There’s a good case to be made for October being the loveliest month, in England at any rate; though only really when the sun shines and the plentiful golden yellows are at their best, like Samuel Palmer landscapes before your eyes.
It’s also a month of melancholy, too, which suits me just fine. The ideal time to get stuck into some serious reading, which, in turn, will feed into writing. Over the years, early autumn has traditionally been a time when I will make a concentrated study of a favourite poet’s oeuvre, to see how the quality of their output, and the clarity of their thinking, deepened over time. Poets who, either by choice or premature death (yes, I realise that most deaths are premature in some respect), published in a disciplined and selective manner are ideal for this, Elizabeth Bishop for one.
Like everyone and anyone who loves poetry, I’ve long liked Bishop’s poems. Curiously, though, real, devoted love for them has been awakened in me through an apparently unlikely source, Colm Tóibín. His book On Elizabeth Bishop, published by Princeton University Press, is as fine a critical reader’s study of another writer as any I’ve ever read. I find it interesting that it should be a writer known until recently solely for his novels, albeit wonderful ones at that, who has really opened my eyes. I won’t spoil the book for anyone who might be tempted to buy a copy, save to quote just the first sentence of the opening section (‘No Detail too small’), which alone was enough to make me sit up and reflect:
She began with the idea that little is known and that much is puzzling.
Tóibín continues:
The effort, then, to make a true statement in poetry—to claim that something is something, or does something—required a hushed, solitary concentration.
Much more than, say, his late compatriot Eavan Boland did, he gets to the heart of Bishop’s statement-making, her restraint – what’s unsaid in her poetry as much as what is said, especially in comparison to her close friend Robert Lowell – and the exactness of her writing. In so doing, he quotes extensively from Bishop’s stories and correspondence (primarily with Lowell, naturally), but also from another great poet, Thom Gunn, who, like Bishop, chose not to take the ‘confessional’ path blazed by Lowell in Life Studies.

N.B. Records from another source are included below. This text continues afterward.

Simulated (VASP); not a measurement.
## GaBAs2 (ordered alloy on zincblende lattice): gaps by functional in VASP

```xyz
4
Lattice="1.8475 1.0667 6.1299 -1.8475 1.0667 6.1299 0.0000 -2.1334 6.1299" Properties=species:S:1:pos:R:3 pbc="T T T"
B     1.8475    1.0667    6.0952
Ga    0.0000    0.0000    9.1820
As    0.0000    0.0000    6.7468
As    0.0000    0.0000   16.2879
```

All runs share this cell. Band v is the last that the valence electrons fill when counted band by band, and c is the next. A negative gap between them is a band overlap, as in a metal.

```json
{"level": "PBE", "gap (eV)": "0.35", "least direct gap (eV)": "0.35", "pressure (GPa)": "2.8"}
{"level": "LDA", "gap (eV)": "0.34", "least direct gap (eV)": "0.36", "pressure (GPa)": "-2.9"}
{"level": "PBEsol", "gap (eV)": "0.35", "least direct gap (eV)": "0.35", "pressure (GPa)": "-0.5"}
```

On the strength of just a few pages of the book, I couldn’t resist buying Tóibín’s poetry collection, Vinegar Hill, published by Carcanet. It could’ve been a dreadful vanity project, but, as any of the recent online readings he’s undertaken attests (there are several on YouTube), Tóibín’s humility about his poetry appears genuine and heartwarming. By and large, it’s a very good collection, albeit rather bloated – thinning out by a third, maybe almost a half, could’ve made it brilliant. All the same, I enjoyed and admired it.